Golf Pros: Will Your Population Base Support Your Business?


Golf Pros: Will Your Population Base Support Your Business?

If you are located in a major metropolitan area, like Los Angeles, Miami, Dallas, or Chicago,  do some research to discover how many people live within a 3 – 6-mile radius of your operation or intended operation. A population base of 20,000 – 30,000 people will provide a strong marketing base for a golf teacher. We will use a 30,000 population base in the examples that follow.

In lightly populated rural areas, like Iowa, North Dakota, or South Carolina, people are not averse to driving long distances. They do it every day to get to the store or to work or to school. In such an area, it’s possible to stretch the population base to a 15 – 20-mile radius from your location to achieve the desired 30,000-plus people.

If yours is the only golf instructional business in your chosen area, you have the potential to capture at least a 2 to 5% share of your 30,000-plus population base. If you run your business at peak efficiency, you will have anywhere from 600 to 1,500 potential students coming to you for lessons over a period of time. If you do your job well, many will return year by year.

Let’s suppose you attract and sign up 600 students in the course of a year, and sell an average of only five lessons to each. A few minutes on your pocket calculator will demonstrate that you can make an excellent living.

Looking at the equation from another angle,  if you have a reasonably constant base of about 50 – 60 students, and give each of them one lesson a week, you will be a financial success.

The Advertising, Social Media, Promotion and Sales sections that follow in order will show you how to attract customers, and experience will quickly define the specific methods that are most effective in your market.

Other Instructors In Your Area

What if there are other golf instructors in your area? Then you must share the potential students with your competitors!

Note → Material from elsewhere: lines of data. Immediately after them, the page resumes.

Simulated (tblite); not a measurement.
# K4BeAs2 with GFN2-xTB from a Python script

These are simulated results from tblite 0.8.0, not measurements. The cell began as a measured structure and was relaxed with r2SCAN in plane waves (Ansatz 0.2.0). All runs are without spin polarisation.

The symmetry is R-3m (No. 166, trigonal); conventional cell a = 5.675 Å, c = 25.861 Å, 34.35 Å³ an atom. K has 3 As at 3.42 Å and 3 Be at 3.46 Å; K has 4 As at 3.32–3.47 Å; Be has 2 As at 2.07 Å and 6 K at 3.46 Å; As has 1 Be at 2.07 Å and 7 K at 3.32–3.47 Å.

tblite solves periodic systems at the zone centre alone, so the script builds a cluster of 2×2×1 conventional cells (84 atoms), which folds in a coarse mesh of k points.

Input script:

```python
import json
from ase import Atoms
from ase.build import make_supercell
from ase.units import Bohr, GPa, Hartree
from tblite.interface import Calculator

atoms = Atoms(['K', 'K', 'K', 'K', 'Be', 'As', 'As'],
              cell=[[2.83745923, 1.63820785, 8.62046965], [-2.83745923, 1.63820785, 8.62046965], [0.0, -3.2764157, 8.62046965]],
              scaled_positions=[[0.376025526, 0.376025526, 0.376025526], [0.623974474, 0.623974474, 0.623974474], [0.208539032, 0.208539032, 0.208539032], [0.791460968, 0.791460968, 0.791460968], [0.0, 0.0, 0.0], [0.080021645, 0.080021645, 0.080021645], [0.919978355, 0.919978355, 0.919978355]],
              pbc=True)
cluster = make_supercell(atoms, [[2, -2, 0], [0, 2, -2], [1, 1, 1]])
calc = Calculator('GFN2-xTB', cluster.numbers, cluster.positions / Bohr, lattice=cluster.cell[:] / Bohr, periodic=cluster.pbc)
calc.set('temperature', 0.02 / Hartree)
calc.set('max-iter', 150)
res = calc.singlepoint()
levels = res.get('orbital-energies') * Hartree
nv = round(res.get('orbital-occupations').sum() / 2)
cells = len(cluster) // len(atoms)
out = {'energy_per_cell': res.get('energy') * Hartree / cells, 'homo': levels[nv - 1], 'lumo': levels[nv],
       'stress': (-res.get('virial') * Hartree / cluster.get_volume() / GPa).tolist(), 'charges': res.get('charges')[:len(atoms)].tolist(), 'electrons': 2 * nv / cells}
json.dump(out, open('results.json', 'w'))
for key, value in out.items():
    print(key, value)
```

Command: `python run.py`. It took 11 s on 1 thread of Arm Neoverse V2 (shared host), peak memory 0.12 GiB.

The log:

If your operation is located in a rural location with a population of 30,000 in a 15 – 20-mile radius, but there are three competing instructors in the same area, you have a problem. Unless your competitors are totally inept, your business, fourth in line for the population base, will have a tough time breaking even!

At best, all four schools will be competing for the same potential golf students. If you factor in a 40% dropout rate, you are left with 900 potential students who may or may not enroll.

Appearances Can Be Misleading

You may think there’s still room for you to prosper, and all four instructors will average enough students to make a good living. Very unlikely. There’s one elusive element that upsets the entire equation: The Establishment Factor. Your top two competitors may have been in business for more than five years, and have established deep roots in the community.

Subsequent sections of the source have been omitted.